Peter the apostle spent time with Judaizing Christians after the Resurrection of the Christ. When they argued that anyone who wished to become a Christ-Follower must first take on them the ritual elements of Judaism, including circumcision, he agreed.
Peter, the apostle, spent time with Greek-speaking Christians after the Ascension of the Christ. When the Greeks argued for no intermediate step between paganism and Christ-following, Peter agree with them. They need not take on them the ritual marks of Judaism.
Paul confronted him about these seeming contradictions. Paul offered his evidence to Peter's face before the council. He did not record Peter's response. Supposedly, Peter may have said he was misquoted.
In fact, the Judaizers needed to hear their faith is complete in Christ. As such, no ritual sign beyond baptism is required or necessary. Baptism itself is not required to complete some cycle of salvation but it is necessary (and lovely) because our Lord practiced baptism.
In fact, the Greek speakers needed to hear about the distinctly Jewish, this-world flavor of Messiahship. The Jewish heritage of faith is not a Book Faith, regardless of their high regard for the Hebrew Bible. Jewishness feeds Christianity from its perfectionism, which Christians call discipleship. Jewishness nurtures Christianity with its emphasis on care for human life and creation, which the post-Modern Christians are starting to adopt with their eco-theology. Christianity lost as much when it left Judaism as Judaism lost when it pushed out the Christians
Peter must have despised both crowds. He never willingly told them the truth.
Peter must have had enormous political pressures brought on him by both sides. Imagine, it is tougher for leadership when their movement becomes a success.

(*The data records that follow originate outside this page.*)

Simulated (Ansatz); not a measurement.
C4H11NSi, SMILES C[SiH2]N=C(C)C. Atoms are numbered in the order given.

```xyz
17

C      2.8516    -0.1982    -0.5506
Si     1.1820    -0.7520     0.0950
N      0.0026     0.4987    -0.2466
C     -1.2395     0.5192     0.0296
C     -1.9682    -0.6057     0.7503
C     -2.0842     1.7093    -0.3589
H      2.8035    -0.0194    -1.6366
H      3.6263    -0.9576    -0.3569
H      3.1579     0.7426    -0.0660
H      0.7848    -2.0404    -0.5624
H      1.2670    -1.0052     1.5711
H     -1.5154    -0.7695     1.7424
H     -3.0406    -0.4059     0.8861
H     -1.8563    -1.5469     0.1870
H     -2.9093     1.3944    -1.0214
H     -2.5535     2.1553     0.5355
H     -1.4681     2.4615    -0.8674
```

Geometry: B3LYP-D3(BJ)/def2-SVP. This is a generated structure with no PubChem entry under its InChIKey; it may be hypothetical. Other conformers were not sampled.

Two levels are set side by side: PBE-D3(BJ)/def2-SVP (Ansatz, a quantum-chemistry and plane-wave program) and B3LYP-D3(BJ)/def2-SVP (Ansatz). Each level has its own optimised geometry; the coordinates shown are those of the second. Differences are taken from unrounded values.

To maintain a relationship with one group, Peter must be a Jew of Jews. To establish a connection with the other group, Peter must practice a variety of antinomianism. He must oppose the Law. Peter does everything except tell the truth to either group. Paul confronts him as a hypocrite.
This confrontation comes from the man, Paul, who says he becomes all things to all men, in order to save whom he may. Paul draws lines, Peter draws lines; the difference is between necessary truth telling and tact. For Peter the movement has become the moment. For Paul, still new at institution building, individual salvation is the sunnum bonum of the faith.
Peter experiences his salvation within the context of the (small) apostolic band and then watches the number grow exponentially. Paul experiences his salvation on the Damascus Road. He enters into a period of personal hell, out of which comes his complete conversion. For Paul, individual salvation to prepare a convert for entry into the organization is primary.
Christ-followers and the Institutional Church have been fighting this battle since Peter and Paul.
Christ-following is life-saving, life-seeking and life-affirming. This (now) two thousand year old Faith cannot brook the nostrum of eastern mysticism, the anomie of secularism or the lacuna of paganism. For the Christ-lover, Love is the premier virtue. The Love Ideal of the Christ-follower is the Christian High Virtue. Kant understood this when he decided humans could be ends but never means to an end and so re-coined the Golden Rule for his day.
Peter is trying to hold together a Movement and move it forward. Paul, the Pharisee, tries to purify the Movement for its own good. Peter comes off as the practical hypocrite because the institutional need demands a fluid stance largely devoid of a set position. He must hold two opposing thoughts in perfect tension. The idealist Paul cannot allow him to hold both. He must choose between one or the other.
So, the dilemma at hand seems to be this; how to tell a seeker enough truth to see them make progress toward Christ-following without allowing personal bias or cultural ethos from characterizing (one might say parodying) the one true faith? We all draw lines. Where do we draw them and why? Peter may not be a hypocrite is we see his first mission is to help persons move closer to Christ-following within their own cultural context. Peter is more properly seen as a hypocrite if his dual position on Judaizing is shown to be a patent falsehood intended to curry favor for him personally but without basis in personal conviction. Who but Peter could answer this question? It is a shame we do not have his answer.